Who should enforce the law when protesters block the access road to Maunakea and continue to have unpermitted structures there remained in question Wednesday as the county Board of Ethics struggled with a board resolution and a citizen petition that’s been pending since January.
The board considered its position behind closed doors Wednesday and then again postponed a decision to give Corporation Counsel Joe Kamelamela a chance to explain a 10-page memo he drafted in response to the board’s question about whether it should hire an outside attorney to help parse county and state laws.
In the meantime, Chairman Rick Robinson suggested the petitioners, Lisa Malakaua and Mike Nathaniel, file their petition with the state Ethics Commission as well. That body has staff and budget to investigate the issue, he said.
Malakaua said she had initially filed the complaint with Gov. David Ige, but he sent it to Mayor Harry Kim.
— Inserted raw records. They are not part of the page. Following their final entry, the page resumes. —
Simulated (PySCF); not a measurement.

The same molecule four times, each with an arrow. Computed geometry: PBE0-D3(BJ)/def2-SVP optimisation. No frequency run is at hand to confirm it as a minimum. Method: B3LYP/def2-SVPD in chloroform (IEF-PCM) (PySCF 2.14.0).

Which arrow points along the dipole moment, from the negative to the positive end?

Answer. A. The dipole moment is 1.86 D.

While Maunakea is under state jurisdiction and enforced by the Department of Land and Natural Resources, Ige had delegated much of the responsibility to Kim. In addition, siting structures in a conservation district and whether building permits are required fall under county jurisdiction.
“In addition to DLNR’s own reports, we have documented environmental damage caused by the encampment that continues to this day,” Malakaua and Nathaniel said in their petition. “The state’s non-enforcement of its clear laws we believe count as an ethical violation: they are undermining their self-professed commitment to protect and preserve natural resources.”
Protest leader Noe Noe Wong-Wilson maintains the issue is under the jurisdiction of DLNR and the state Department of Hawaiian Home Lands, not the county.
The county earlier this year accepted $5.3 million from the state as reimbursement for police overtime costs incurred between July 15 and Dec. 31 of last year — a period of increased traffic enforcement on Daniel K. Inouye Highway as scores of protesters occupied a camp on Maunakea Access Road.
The road was blocked from July 16 to Dec. 26, 2019, by protesters, who call themselves “kia‘i,” or “protectors,” opposed to construction of the Thirty Meter Telescope on Maunakea. The groups agreed to stand down, at least temporarily, while negotiations continue.
The larger camp on approximately 50 acres along Saddle Road, also known as Daniel K. Inouye Highway, was dismantled but some structures remain.
The county Ethics Board plans to take up both its own resolution and the citizen petition at its Oct. 14 meeting.